Description

Internet computing and Grid‑technologies promise to change the way we tackle complex problems. They will enable large-scale aggregation and sharing of computational, data and other resources across institutional and geographical boundaries.

Internet computing is just a special case of something much more powerful: the ability for communities to share resources as they tackle common goals. Business today is increasingly international and multidisciplinary. It is not unusual for corporations to span states, countries and continents. It is also not unusual for corporations to bundle together a variety of industries and to collect information and generate expertise in various areas of business, technology and science. E‑mail and the World Wide Web provide basic mechanisms that allow such groups to work together. But what if they could link their data, computers and other resources into a single virtual office? So-called Grid‑technologies seek to make this possible by providing the protocols, services and software development kits needed to enable flexible, controlled resource sharing on a large scale.
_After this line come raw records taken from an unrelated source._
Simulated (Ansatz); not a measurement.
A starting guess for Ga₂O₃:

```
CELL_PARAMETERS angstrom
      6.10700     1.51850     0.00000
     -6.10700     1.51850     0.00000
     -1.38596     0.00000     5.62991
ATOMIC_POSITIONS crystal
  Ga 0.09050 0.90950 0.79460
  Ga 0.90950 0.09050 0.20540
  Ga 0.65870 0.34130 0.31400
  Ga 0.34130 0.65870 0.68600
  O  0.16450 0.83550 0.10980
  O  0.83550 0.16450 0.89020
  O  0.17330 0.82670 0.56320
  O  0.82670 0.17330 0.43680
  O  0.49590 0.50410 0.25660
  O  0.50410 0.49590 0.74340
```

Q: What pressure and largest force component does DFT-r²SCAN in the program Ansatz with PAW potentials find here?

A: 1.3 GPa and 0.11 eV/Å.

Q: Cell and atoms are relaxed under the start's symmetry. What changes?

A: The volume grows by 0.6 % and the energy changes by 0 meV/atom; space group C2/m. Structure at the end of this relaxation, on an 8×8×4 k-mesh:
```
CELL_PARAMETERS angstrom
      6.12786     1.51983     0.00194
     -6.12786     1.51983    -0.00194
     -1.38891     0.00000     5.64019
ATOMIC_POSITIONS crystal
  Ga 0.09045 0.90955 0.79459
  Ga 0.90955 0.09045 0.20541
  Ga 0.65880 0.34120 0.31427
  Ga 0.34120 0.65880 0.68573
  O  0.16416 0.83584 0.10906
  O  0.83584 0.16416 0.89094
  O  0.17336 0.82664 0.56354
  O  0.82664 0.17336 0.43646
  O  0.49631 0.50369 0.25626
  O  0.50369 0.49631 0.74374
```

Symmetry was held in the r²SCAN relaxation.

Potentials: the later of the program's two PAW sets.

The World Wide Web has facilitated unprecedented ways of speedy global information sharing. The Grid‑technology will build on this by allowing facilitating the global sharing of not just information but of tangible assets to be used at a distance. Very large databases - literary terabytes and petabytes of information - that now are geographically confined will become Grid‑sharable. This is why - in addition to the computational Grid technology recent efforts are directed into developing data-Grid infrastructures[1].

[1] The most outstanding example is the European Data Grid project (EDG) and its successor EGEE (Enabling Grids for E-science in Europe) headed by CERN and founded by the European Commission.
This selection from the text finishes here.